Film Review: Atomic Blonde


★★★★☆

The opening credits to David Leitch’s Atomic Blonde boldly announce that this is not the story of the Berlin Wall’s fall – its symbolic destruction instead serving as a backdrop for superspy Lorraine Broughton’s (Charlize Theron) often thrilling misadventures.

Opening on the first of many gorgeously composed, monochromatic shots, Lorraine emerges from an ice bath, her muscular back wracked with bruises and cuts. This brief sequence tells all we need to know about Lorraine – cold, brutal (and brutalised), and with her body half submerged and unnaturally lit, possibly duplicitous. Theron’s hard sensuality is a perfect fit for the role, recalling her robotic turn in Prometheus, but suffused with a vulnerability that balances out the toughness. Called in to HQ to account for a recent mission gone wrong, Lorraine curtly tells her story in flashback to MI6 boss Eric Gray (Toby Jones) and CIA man Emmett Kurzfeld (John Goodman).

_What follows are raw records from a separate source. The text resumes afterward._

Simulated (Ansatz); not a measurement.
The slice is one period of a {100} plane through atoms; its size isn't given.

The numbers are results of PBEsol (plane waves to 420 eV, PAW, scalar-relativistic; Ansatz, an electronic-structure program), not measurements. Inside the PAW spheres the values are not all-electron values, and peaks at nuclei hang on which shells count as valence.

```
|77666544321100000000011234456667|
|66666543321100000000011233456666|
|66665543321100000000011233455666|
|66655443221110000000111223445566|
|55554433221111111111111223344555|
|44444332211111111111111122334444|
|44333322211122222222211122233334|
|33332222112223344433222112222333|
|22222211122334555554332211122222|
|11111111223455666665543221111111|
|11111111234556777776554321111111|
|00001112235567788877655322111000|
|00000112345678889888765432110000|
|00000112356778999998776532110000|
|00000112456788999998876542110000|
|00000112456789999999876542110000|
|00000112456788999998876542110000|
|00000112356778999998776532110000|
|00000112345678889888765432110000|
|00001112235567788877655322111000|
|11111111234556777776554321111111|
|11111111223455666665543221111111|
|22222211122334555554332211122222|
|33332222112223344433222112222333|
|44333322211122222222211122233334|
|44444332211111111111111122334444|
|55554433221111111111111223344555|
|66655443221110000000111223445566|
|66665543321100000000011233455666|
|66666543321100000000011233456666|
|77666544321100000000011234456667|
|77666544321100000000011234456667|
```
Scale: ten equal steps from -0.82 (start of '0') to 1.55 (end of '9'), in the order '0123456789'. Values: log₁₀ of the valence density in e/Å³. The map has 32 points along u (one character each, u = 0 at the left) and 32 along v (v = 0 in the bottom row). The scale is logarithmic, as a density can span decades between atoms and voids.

The mission in question follows the assassination of MI6 agent Gasciogne (Sam Hargrave), who was in possession of a list of fellow operatives, now in the hands of a KGB officer. Lorraine is to rendezvous with David Percival (James McAvoy) in Berlin, reacquire the list as well as securing the defecting Stasi agent who furnished Gasciogne with it. Cue plenty of double and triple crossings, a plot that exponentially twists itself into daft convolutions, and lashings of impeccably choreographed action, all set to an arch 1980s soundtrack.

As the co-director of John Wick, it’s no surprise that former-stuntman Leitch’s action sequences are the star attraction here. A bravura scene in an apartment block treads the fine line between grounded brutality and ludicrous, exhilarating spectacle. The camera, intimately aware of its space, uses a fluid sense of rhythm to direct the audience’s attention like the misdirecting gestures of a magician. But John Wick 3 this is not – the singular purpose of that series is sacrificed for a plot that becomes increasingly incoherent, leading to a somewhat slapdash finale.

In place of coherence, however, is a palpable on-screen texture, from the neon-soaked locales, evocations of East and West Berlin, and the period setting set to an obvious but no-less effective soundtrack. Atomic Blonde is a film that unapologetically bears its influences for all to see: the action choreography of John Wick, the European setting of Bourne, the sexuality of Bond – here rendered with a superfluous but charged dalliance with Sofia Boutella’s Delphine Lasalle – and the more 80s-than-80s lighting of The Neon Demon.

In the film’s richest sequence, Lorraine fights a KGB agent behind a cinema screening of Andrei Tarkovsky’s Stalker before Lorraine crashes through the screen and out the other side. While the lighting recalls a similar sequence in Skyfall, the mise en scène pays playful homage to the Russian film’s preoccupation with space and borders, thematically connecting it to the German border that will also soon be crashed through. A little overlong and lacking the thematic clout to justify its knotty plot, Atomic Blonde is nevertheless an exhilarating, visceral actioner, more than making up for its flaws with a surfeit of verve and style.